Jim Chaney breaks out the crayon box.

Last week, I fretted about Georgia’s offense being somewhat predictable due to Jake Fromm’s limits.

Speaking of pre-snap reads, those are even easier for Fromm to handle when he’s making them from the shotgun or pistol rather than under center.  Given his background and experience, that’s hardly surprising.  Unfortunately, that can make for predictable playcalling.

Looking at last week’s game against Samford, Georgia broke away from at least one tendency it had the game prior against Notre Dame. Georgia increased its plays from under center with its first-team offense. In total, the Bulldogs ran 21 plays under center compared to 30 plays in the shotgun against Samford.

While Smart said switching between shotgun and from under center is “overrated” when it comes to analysis, it does play a part in what the opposition is trying to find out.

“They can look at those things, see it, try to get tendencies off it,” Smart said. “I think every coach in America is trying to break his tendencies.”

But the reason for noting the number of plays under center and out of the shotgun in the Samford game is important for one particular reason. Of the 21 plays under center, quarterback Jake Fromm threw from this spot zero times.

Fromm received only one passing call from under center against Notre Dame and he was sacked on the play.

The tendency here is that Fromm isn’t going to throw the ball when Georgia is under center.

All you can do is all you can do, obviously, and, to be fair, Georgia was going to run the ball down Samford’s throat no matter what formation in which it lined up.  Still, with an opponent like Mississippi State, which showed last week it does an excellent job with its game prep, that’s got to be a major concern.  Maybe Chaney deserves to be cut a little more slack than he gets.

Instead, it looks like a certain former Georgia defensive coordinator got baited.

During the week of practice, Georgia’s offense practiced the flea-flicker play over and over.

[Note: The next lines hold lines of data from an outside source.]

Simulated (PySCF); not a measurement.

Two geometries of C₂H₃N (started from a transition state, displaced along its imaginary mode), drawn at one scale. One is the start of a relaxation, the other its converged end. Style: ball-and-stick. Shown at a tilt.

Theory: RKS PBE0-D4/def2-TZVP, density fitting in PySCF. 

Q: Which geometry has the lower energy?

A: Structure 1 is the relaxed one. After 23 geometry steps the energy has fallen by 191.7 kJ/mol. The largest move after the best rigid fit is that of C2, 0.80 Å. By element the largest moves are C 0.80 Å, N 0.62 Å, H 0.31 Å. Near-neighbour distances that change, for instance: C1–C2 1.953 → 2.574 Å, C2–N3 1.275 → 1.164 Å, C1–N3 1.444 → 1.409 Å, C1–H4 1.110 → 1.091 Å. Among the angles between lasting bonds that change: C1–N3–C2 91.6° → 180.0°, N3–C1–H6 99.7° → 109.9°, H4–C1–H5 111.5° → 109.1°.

On Thursday, the offense was told it would begin Saturday’s 31-3 win over Mississippi State with the particular play. It was something head coach Kirby Smart saw on film that he believed would work early in the game. Plus, taking a deep shot that early might soften Mississippi State’s box against the run…

On the play, quarterback Jake Fromm lined up under the center on what looked like a run play. After all, Fromm did not attempt a pass from under center the week before against Samford. Mississippi State loaded the box to prevent the run in response.

Fromm handed the ball off to running back Nick Chubb, who then pitched the ball back to Fromm. Godwin was left wide open for what turned into a 59-yard touchdown reception.

Smart said he spoke with offensive coordinator Jim Chaney about the potential play call on Wednesday, which is when the final decision was made to go with it.

“I thought it was there. And it worked,” Smart said.

That wasn’t the only unpantsing that worked.

Throwing the ball only 12 times, Fromm posted a 270.70 passer rating last night. Passer ratings from Mississippi State’s three other 2017 opponents:  53.25, 93.30 and 84.51.  In the last decade, no other quarterback has eclipsed that mark against MSU.

After his third start as a true freshman, Fromm is now second in the SEC in passer rating.  Somebody’s putting him a position to succeed.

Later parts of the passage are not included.